Finding herself swept back into the world she left behind, we quickly learn that this southern belle hides a checkered past. She has a husband that she must divorce before she can have this dream wedding. The only problem is that Jake (Josh Lucas, “American Psycho”) wants her to remember her roots before signing the papers. In a whirlwind of old stories and older friends, Melanie soon reinvents her southern accent, recreates the days of felony Melanie, and offends all of her country bumpkin chums before she realizes what home used to be like. Everything hits her with a dose of modesty as she loses her yuppie, snobby edge and becomes willingly re-appropriated. Problems arise when her package of lies that represented her life in New York surface in Alabama, where the charade continues. Her actions come full-circle, as she must decide whether to take action on her new feelings for Jake, whom she fell in love with as a 10-year-old.

This film is a pleasant surprise of a lighthearted comedy. Enjoyable jokes and memorable characters make the film one worth sitting through on a weekend date night. Witherspoon is gorgeous with her southern accent, and her performance is exceptional. Josh Lucas is funny and has a classic down home style akin to Matthew McConaughey. Even the supporting roles are pleasing as they welcome everyone down for a taste of the Deep South. Fred Ward, as Melanie’s father, has some hilarious scenes; Ethan Embry draws laughs as an unconventional southern character; and Candice Bergen is always funny in her sophisticated, high society mode.

On the downside, however, the North versus South undercurrent sidetracks the romantic comedy aspect of the story. The film repeatedly reminds viewers that history should be remembered but does so in a tiring fashion. Melanie is caught between her life in New York and past in Alabama, but everybody else fulfills some stereotype of their respective territory or profession, including a gay fashion designer. Although these do have their place in the film, director Andy Tennant (“Ever After”) overplays them to solicit laughter that only hinders the story.

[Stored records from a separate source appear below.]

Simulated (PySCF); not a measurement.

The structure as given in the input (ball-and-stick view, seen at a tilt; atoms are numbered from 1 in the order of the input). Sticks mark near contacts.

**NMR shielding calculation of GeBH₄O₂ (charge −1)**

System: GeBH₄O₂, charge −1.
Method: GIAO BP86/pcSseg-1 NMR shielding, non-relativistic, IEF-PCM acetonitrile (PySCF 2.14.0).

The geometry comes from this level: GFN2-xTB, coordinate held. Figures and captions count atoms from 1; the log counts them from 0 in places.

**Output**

“Sweet Home Alabama” has little to stand on besides its performances and humor. Somewhere in the midst of a good idea, the predictable story is depleted with holes. Too much screen time is spent with Melanie struggling inside, and not enough attention is given to the multitude of complex characters and history around her. Great potential could have been reached, but Tennant and the writers settle for a simple, mindless romantic comedy.

It might not be the best film of the year, but the movie does leave viewers with both a lingering good feeling and a smile.